There are tons of scary books that work for teens - including some adult titles. I for sure read Carrie and The Shining (both by Stephen King, as if I truly need to tell you that) when I was a teen (junior or senior in high school) and they were perfect for me at that age. (I am, in fact, giving these books to my girls for All Hallow's Read this year.) One Stephen King book that works for younger teens is The Girl Who Loved Tom Gordon, in which a 9-year old girl named Trisha gets lost in the woods, straying far from the trail. She spends days on her own trying to make her way back to civilization, eventually succeeding, aided by her determination and her fondness for pitcher Tom Gordon.
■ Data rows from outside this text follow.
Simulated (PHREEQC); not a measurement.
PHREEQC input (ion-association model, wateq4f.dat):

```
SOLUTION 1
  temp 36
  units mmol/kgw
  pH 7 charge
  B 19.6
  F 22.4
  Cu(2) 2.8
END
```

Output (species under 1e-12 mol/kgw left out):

Devoured by Amanda Marrone is one of the scariest YA books M has ever read, which is why it makes this list. Not only is the main character enlisted to dress up as Snow White for a particular attraction, but she is also subjected to the owners' hall of mirrors, which includes a particularly nasty sort of magic mirror. There are ghosts in this book as well, but the ghosts are actually far less scary than some of the actual humans with whom Megan must deal.
Killing Britney by Sean Olin is creepy/scary indeed. The main character, Britney, proves to be completely unreliable in this book, which I found so disturbing I didn't want to keep it in the house, so I donated it to the library. The body count piles up and it appears that someone is trying to kill Britney, but most readers will not see the twist coming in this one.
In stores now, Zombies v. Unicorns, edited by Holly Black and Justine Larbalestier, is one heck of an anthology, combining funny with wistful and including a bit of the scary. My favorite story in the book might be Margo Lanagan's A Thousand Flowers, and it's decidedly a twisty/twisted tale that will horrify you for sure.